20060618

20060618

I'm a bit depressed about a and m leaving for florida. i had my big awakening over a week ago (thanks to seeing some incriminating emails between her and d). i've since sworn off wow, tried to reclaim my life and save our marriage, and fix our issues... i've probably been smothering the shit out of a, as my ocdometer trained its focus from wow onto this new challenge, but i can't help it. m's life and well being depend on us, both of us, and i don't want to let my selfishness (or her selfishness) impede on that. what i won't (and can't) allow is her getting a free ride to cheat on me and expect me to be so naive as to have no idea what's been going on. that she's made a connection with this guy is partly my fault for being distant, but that does not give her the right to do this behind my back.



i am a good person, damnit... i have been a fairly good father, and not all that bad of a husband, although i know recently i have been neglecting a and taking her for granted. i think we've had a really good week, i'm inclined to agree with her on that, but this trip she's taking will decide a lot of things once and for all, and the thought of that is churning my stomach. i have been saying "i'm sorry" too much around her, as if our relationship's problems are my fault. this is not my fight against obesity, addiction or ocd, although that's part of it for sure. this is *our* fight at saving our marriage and giving m a better life than we had, and sometimes it feels as if i'm the only one fighting it.

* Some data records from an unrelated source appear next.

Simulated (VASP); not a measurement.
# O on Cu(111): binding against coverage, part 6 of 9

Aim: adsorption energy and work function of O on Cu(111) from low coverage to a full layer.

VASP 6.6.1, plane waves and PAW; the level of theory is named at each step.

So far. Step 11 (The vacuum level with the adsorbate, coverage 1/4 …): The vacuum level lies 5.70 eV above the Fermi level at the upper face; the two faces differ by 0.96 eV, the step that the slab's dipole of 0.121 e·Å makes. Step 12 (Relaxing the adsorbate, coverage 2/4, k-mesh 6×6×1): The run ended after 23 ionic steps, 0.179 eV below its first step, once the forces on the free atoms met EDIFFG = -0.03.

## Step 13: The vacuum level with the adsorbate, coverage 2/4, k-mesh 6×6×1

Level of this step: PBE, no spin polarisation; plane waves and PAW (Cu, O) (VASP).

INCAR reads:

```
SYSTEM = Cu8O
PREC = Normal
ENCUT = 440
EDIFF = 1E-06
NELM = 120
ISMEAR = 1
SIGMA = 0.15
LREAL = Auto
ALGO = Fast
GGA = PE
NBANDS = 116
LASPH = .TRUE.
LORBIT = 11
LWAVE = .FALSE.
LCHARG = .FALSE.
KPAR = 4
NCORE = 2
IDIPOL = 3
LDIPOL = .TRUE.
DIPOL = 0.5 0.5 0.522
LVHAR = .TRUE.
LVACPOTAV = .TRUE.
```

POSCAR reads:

a has "you're beautiful" set as the ringtone for dave, and as i read those lyrics and what they might imply, i had more of the same feelings of helplessness. she says she gets frustrated with the baby when she can't communicate what's wrong. well here i am, seemingly helpless to stop this trainwreck of inadequacy and frustration from reaching its destination. what am i supposed to do?



my only hope is that this diary will at least set my mind at ease a bit, and allow me to focus on fitness while she is gone to florida with m.



i love her. i share my feelings with her all the time, but sometimes i don't get back much of anything, which makes me wonder if she's as invested as i am in saving this.